So I ended up getting the dreaded “Packet size too big” error from Bacula.
I wasn’t sure when it started, either with the High Sierra update, or with some brew update.
The error looks like this:
20-Oct 12:53 my-bacula-dir JobId 0: Fatal error: bsock.c:579 Packet size=1073741835 too big from “Client: Utopia:192.168.xx.xx:9102. Terminating connection.
It can be reproduced simply by doing “status client”, and will also happen if you try to do a backup.
If you look into the error you’ll find an entry in the bacula FAQ that handles windows specifics, and how to proceed if it’s not the known causes they explain.
Get a trace file using -d100, and report on the list.
So, the first thing I found it won’t make a trace file, at least not on OSX.

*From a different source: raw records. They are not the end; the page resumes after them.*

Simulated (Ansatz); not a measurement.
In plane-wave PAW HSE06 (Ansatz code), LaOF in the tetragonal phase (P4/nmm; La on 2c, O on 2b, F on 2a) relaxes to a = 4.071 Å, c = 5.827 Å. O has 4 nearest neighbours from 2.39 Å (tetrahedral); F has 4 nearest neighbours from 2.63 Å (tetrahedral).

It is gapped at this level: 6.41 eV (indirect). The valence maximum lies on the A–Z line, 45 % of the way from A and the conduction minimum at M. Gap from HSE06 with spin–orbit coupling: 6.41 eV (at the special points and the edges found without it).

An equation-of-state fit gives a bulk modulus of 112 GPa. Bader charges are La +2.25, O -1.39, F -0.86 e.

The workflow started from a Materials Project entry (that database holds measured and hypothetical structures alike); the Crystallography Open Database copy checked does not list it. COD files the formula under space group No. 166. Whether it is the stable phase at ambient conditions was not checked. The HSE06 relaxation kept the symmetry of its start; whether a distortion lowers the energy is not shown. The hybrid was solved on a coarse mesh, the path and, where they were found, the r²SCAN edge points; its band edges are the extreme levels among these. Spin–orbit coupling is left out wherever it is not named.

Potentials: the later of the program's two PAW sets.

You can alternatively use -d100 plus a tcpdump -c 1000 port 9102 to get reasonable debug info.
While looking at the mailing list I also found that the general community support for any mention of this error is horrible.
You’re being told you got a broken NIC, or that your network is mangling the data, etc.
All of which were very plausible scenarios back in, say 2003, when bacula was released.
Nowadays with LRO/GSO and 10g nics it is not super unimaginable to receive a 1MB sized packet. For a high volume transfer application like backup, it is in fact the thing that SHOULD HAPPEN.
But in this case people seem to do anything they can do disrupt discussion and blame the issue on the user. In one case they did that with high effort, even when a guy proved he could reproduce it using his loopback interface, no network or corruption involved at all.
I’m pretty sick of those guys and so I also did everything I could – to avoid writing to the list.
Turns out the last OSX brew update went to version 9 of the bacula-fd while my AlpineLinux director still is on 7.x.
Downgrading using brew switch bacula-fd 7.xxx solved this for good.
Now the fun question is: is it either TSO has somehow influencing bacula 9, but not 7, and my disabling tso via sysctl had no effect? or is it they did at last allow more efficient transfers in newer versions and that broke compatibility BECAUSE for 10 years they’ve been blaming their users, their users’ networks and anything else they could find?
Just so they’d not need to update the socket code?
There are other topics that have been decade-long stuck, and I wonder if they should just be put up as GSoC projects to benefit the community, but also anyone who can tackle them!
- multisession fd’s (very old feature in commercial datacenter level backup, often it can even stream multiple segments of the same file to different destinations. Made sense for large arrays, and makes sense again with SSDs)
- bugs in notification code that cause the interval to shorten after a while
- fileset code that unconditionally triggers a full if you modify the fileset (even i.e. if you exclude something that isn’t on the system)
- base jobs not being interlinked and no smart global table
- design limitations in nextpool directives (can’t easily stage and archive and virtual full at the same time for the same pool)
- bad transmission error handling (“bad”? NONE!). At least now you could resume, but why can’t it just do a few retries, why does the whole backup need to abort in the first place, if you sent say 5 billion packets and one of them was lost?
- Director config online reload failing if SSL enabled and @includes of wildcards exist.
- Simplification of multiple-jobs at the same time to the same file storage, but all jobs to their own files. ATM it is icky to put it nicely. At times you wonder if it wouldn’t be simpler to use a free virtual tape library than deal with how bacula integrates file storage
- Adding utilities like “delete all backups for this client”, “delete all failed backups, reliably and completely to the point where FS space is freed”
It would be nice if it doesn’t need another 15 years till those few but critical bits are ironed out.
And if not that, it would be good for the project to just stand by its limitations, it’s not healthy or worthy if some community members play “blame the user” without being stopped. The general code quality of bacula is so damn high there’s no reason why one could not admit to limitations. And it would probably be a good step for solving them.